In Venezuela Votes Soon -- And the U.S. Isn't Missing Its Chance to Meddle World Post 12/01/2015, he reports:
The campaign for Venezuela's Dec. 6 National Assembly election is only three weeks long, but in the United States it started about six months ago with leaks by anonymous U.S. officials making unsubstantiated allegations that Venezuelan officials were running a "cartel." More recently, relatives of Venezuela's first lady Cilia Flores were arrested and taken (not extradited) to the U.S. after being lured by DEA agents to Haiti. Then last week, when an opposition politician was shot and killed, the secretary general of the Organization of American States, Luis Almagro, immediately joined Washington in trying to make it look like a political murder. Within a day, evidence from investigations appeared to show that the victim was likely a gang member killed by a rival gang.In Hillary Clinton and a Venezuelan Murder Mystery: Who Killed Luis Manuel Díaz? Venezuela Analysis 12/05/2015, Weisbrot notes:
To understand the strategy of the U.S. government and its allies -- including Almagro and now the president-elect of Argentina -- we have to look at what happened in the 2013 Venezuelan presidential election. In 2013, President Maduro won by 1.5 percentage points, but there was absolutely no doubt about the result. Because of the extensive safeguards in the voting process -- including an immediate audit, with witnesses, of a random sample of 54 percent of voting stations -- former U.S. president and election expert Jimmy Carter called Venezuela's election system "the best in the world."
But the Venezuelan opposition, not for the first time, rejected the result and claimed fraud, taking to the streets with violent demonstrations. The U.S. government, with almost no allies, backed the protestors by refusing to recognize the election results. The stage was set for increasingly violent conflict, but South American governments stepped in and publicly pressured Washington to join the rest of the world in accepting the results.

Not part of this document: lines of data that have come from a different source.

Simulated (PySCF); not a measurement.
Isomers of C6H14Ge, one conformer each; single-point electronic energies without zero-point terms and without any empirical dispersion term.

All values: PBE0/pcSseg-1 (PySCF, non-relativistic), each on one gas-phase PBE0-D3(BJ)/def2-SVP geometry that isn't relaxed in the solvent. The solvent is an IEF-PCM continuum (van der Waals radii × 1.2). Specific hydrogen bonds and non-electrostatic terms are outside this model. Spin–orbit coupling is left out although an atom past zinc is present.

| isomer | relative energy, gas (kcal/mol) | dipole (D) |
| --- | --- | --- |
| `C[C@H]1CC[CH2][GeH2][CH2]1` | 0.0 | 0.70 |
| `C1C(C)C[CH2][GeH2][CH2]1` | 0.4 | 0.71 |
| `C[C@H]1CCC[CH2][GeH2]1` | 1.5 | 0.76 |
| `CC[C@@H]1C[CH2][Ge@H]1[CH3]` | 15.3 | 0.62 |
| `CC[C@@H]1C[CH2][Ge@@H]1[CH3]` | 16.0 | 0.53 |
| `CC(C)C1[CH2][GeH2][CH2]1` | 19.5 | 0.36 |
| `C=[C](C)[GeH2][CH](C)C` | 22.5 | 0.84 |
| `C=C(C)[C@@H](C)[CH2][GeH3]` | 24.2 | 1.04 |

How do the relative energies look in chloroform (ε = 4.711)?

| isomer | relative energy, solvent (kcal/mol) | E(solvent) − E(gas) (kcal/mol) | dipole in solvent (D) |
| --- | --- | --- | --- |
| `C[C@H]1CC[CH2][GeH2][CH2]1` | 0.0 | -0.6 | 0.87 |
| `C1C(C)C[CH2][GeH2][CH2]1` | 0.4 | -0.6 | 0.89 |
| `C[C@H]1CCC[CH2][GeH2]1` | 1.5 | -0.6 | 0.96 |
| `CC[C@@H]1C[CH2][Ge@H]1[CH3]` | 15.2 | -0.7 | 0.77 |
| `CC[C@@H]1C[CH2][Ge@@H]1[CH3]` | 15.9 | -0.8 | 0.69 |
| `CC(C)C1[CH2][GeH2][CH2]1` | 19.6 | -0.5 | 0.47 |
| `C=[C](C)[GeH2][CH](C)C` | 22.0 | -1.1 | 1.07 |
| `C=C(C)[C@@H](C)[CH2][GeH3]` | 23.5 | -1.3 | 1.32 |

On November 30, Hillary Clinton stated that she was "outraged at the cold blooded assassination of Luis Manuel Díaz on stage at a rally last week." She was referring to the killing of a local opposition leader in Venezuela on November 25. It was clear from her remarks that she was blaming the government for the murder. Her statement appeared to be part of an international campaign to delegitimize Sunday's congressional elections in Venezuela, and it spread quickly throughout the global media.
Clinton is familiar with these types of international campaigns for regime change. In her recent book, "Hard Choices" she acknowledges her role in helping prevent the democratically-elected president of Honduras, overthrown in a military coup, from returning to office in 2009; and recently released emails add further detail.